Technology Rings Up the World: New communications services bring social, political changes.
John M. Eger, The San Diego Union-Tribune, June 14, 1992

Capitalism is in triumph. Everywhere in the world state-run telephone monopolies are being privatized and commercialized, and new communications services are being offered by a growing number of suppliers. Even in the former Soviet Union and Eastern Bloc countries there is an understanding that robust telecommunications infrastructures are essential ingredients to national wealth and individual well-being . . . and marketplace economics are fast replacing the heavy hand of demand economies.

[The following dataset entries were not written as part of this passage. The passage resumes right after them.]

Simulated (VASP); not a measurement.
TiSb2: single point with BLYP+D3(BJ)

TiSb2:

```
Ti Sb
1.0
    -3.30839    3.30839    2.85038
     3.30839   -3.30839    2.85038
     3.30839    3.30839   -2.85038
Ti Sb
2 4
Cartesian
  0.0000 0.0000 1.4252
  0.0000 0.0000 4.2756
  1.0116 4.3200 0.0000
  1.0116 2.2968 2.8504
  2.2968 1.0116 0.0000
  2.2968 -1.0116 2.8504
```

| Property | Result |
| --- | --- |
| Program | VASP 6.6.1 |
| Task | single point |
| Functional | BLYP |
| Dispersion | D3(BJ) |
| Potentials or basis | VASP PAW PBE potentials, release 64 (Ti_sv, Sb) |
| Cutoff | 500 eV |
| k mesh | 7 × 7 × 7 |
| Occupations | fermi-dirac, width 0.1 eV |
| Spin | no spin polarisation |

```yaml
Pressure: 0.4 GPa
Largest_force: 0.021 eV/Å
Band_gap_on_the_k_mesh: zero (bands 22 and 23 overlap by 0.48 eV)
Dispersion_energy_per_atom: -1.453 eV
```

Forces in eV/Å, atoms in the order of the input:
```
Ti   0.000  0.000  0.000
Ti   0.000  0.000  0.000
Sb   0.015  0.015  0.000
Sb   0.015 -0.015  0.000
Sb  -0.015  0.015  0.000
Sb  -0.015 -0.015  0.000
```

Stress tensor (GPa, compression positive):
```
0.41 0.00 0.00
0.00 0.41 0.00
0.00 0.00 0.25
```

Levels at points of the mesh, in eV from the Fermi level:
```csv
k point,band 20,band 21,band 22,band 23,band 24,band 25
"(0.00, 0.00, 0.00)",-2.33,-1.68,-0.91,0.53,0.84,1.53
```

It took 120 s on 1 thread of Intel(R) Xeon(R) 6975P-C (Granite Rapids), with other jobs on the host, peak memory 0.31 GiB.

Among participants in BusinessWeek Magazine's third annual symposium on "The Future of World Telecommunications" held recently in New York, the mood was decidedly upbeat. For the global corporation, vitally dependent upon the free, relatively unfettered flow of information in the world, the idea of tying together its far-flung subsidiaries, suppliers and consumers in a borderless world of communications, was tidal wave of good news.

But the sense that what we were talking about represented just the first wave of change, with much more change and disorder to follow, was pervasive. For what we are dealing with is a technology involving social and political change on a scale and at a speed never before experienced by human beings or their institutions.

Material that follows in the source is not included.